The shadow chief secretary to the Treasury on why the race to be Labour's leader is far from over.

They think it’s all over.

But they’re wrong.

The fat lady has yet to sing.

The commentary and reporting around the Labour party leadership campaign has started to assume we have a winner already in Jeremy Corbyn. The analysis, conjecture, predictions/complete guesswork about what happens next has begun in earnest. So we have seen speculation about who will be appointed to a Corbyn shadow cabinet, and “meet the team” pieces about Jeremy’s backroom operation.

Which is all very interesting and makes for the usual Westminster knockabout of who might be up and who might be going in the other direction pdq...

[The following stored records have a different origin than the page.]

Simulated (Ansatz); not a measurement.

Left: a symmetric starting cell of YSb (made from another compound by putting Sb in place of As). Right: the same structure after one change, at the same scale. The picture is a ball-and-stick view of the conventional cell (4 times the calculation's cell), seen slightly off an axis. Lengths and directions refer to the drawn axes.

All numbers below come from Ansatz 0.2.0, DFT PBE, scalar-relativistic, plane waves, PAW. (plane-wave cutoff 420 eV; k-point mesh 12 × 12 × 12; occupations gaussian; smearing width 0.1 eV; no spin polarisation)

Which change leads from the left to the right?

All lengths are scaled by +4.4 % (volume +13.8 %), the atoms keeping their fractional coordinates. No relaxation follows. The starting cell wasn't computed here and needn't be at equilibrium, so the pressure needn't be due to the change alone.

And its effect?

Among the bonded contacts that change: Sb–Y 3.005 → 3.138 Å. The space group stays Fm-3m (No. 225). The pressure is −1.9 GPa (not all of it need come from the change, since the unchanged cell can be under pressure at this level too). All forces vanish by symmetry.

But I think it’s a mistake to say that Jeremy has already won.

Because I hear that tens of thousands of Labour party members, affiliates and registered supporters are yet to receive their ballot papers. And I am one of them. I can’t remember the last time I checked my post quite so religiously! But alas, my papers are yet to arrive.

This worries me a bit about the process. But mostly (assuming all the remaining ballots finally land in enough time to let us all vote) it tells me that frankly it’s still game on as far as the battle to become the next leader of the Labour party is concerned.

And this is reinforced when we consider the tens of thousands who have apparently received their papers but who have yet to vote. At every event I have attended in the last couple of weeks, and in at least half of all conversations I have had with members across the country, members are still making their minds up.

This is why we have to continue fighting for every vote until the end – and I will be fighting to get out every vote I possibly can for Yvette Cooper.

Over the campaign, Yvette has shown that she has a clear vision of the kind of Britain that she wants to see.

A Britain that tackles head-on the challenges of globalisation. Instead of the low-wage low-skill cul-de-sac being crafted by the Tories, Yvette's vision is for 2m more high skill manufacturing jobs. To support families she will prioritise a modern childcare system with 30 hours of fully funded child care for all 3 and 4 year olds and she will revive the bravery of post war governments to make sure 2m more homes are built within ten years.

It's an optimistic vision which taps into what most people in this country want. A job and a home.

And the responses of the focus groups on Newsnight a few days ago were telling – Yvette is clearly best placed to take us on the long journey to the 2020 general election by winning back former Labour voters.

We will not win an election without winning these groups back – and we will have to move some people who were in the blue column this time, to the red one next time. There is no other way to do it – and Yvette is the only person who can grow our party outwards so that once again we can build a winning coalition of voters across the country.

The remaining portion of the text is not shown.